Software Bill of Materials (SBOM)

Describe the problem you would like to solve

As an OJS platform provider, I need to know all dependencies used in production of my application, in order to know about the provenance of my components and to mitigate security risks.

Describe the solution you’d like

OJS provides an SBOM in SPDX format, alternatively CycloneDX.

Who is asking for this feature?

Systems engineers, SREs + DevOps

Additional information

Interesting. In the TC we are exploring how to indicate better OxS tools requirements.

A couple of questions:

  • Whats the main benefit of SBOM vs composer.json.
  • Do you have any experience in the auto-generation of human-readable versions of requirements.txt?

I just found this, but I don’t know if there are better options:
https://cve-bin-tool.readthedocs.io/en/latest/sboms_for_humans/README.html

Cheers,
m.

While the use cases certainly overlap, this is explicitly about machine-readable representations for automatic processing.

SBOMs in SPDX or CycloneDX format are use to help assess the security posture of an organisation and its deployments.

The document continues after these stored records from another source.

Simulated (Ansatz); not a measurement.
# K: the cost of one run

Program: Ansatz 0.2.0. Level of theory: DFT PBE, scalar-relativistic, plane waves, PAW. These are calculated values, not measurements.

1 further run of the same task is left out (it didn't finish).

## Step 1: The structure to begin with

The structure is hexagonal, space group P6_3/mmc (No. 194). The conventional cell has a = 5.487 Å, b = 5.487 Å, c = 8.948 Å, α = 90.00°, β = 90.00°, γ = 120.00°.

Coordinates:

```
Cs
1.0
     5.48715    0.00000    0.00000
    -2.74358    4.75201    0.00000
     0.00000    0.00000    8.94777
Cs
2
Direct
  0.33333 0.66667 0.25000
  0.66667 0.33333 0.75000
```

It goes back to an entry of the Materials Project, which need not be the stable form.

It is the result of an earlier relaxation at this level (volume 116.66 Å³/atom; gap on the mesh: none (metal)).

This is also why a direct opposition with composer.json does not appear useful. They seem to serve similar purposes for their ecosystem, meaning being able to depict dependencies present, once for attestation and once for installing packages in a package manager.

I am not sure if I a human-readable version of a Pythonic requirements.txt is covered by the use case for SBOMs. Also the Python ecosystem seems to have moved on to declaratively pinning versions with pyproject.toml + uv.lock.

OK, so my understanding is that the lock file composer can create solves the problem you identified (making all the dependencies clear) but that the standardized machine-readability that something like SPDX would provide is an essential part of the solution as well…? Can you elaborate @jonr – like is it so that you can use other tools to check the dependencies or…?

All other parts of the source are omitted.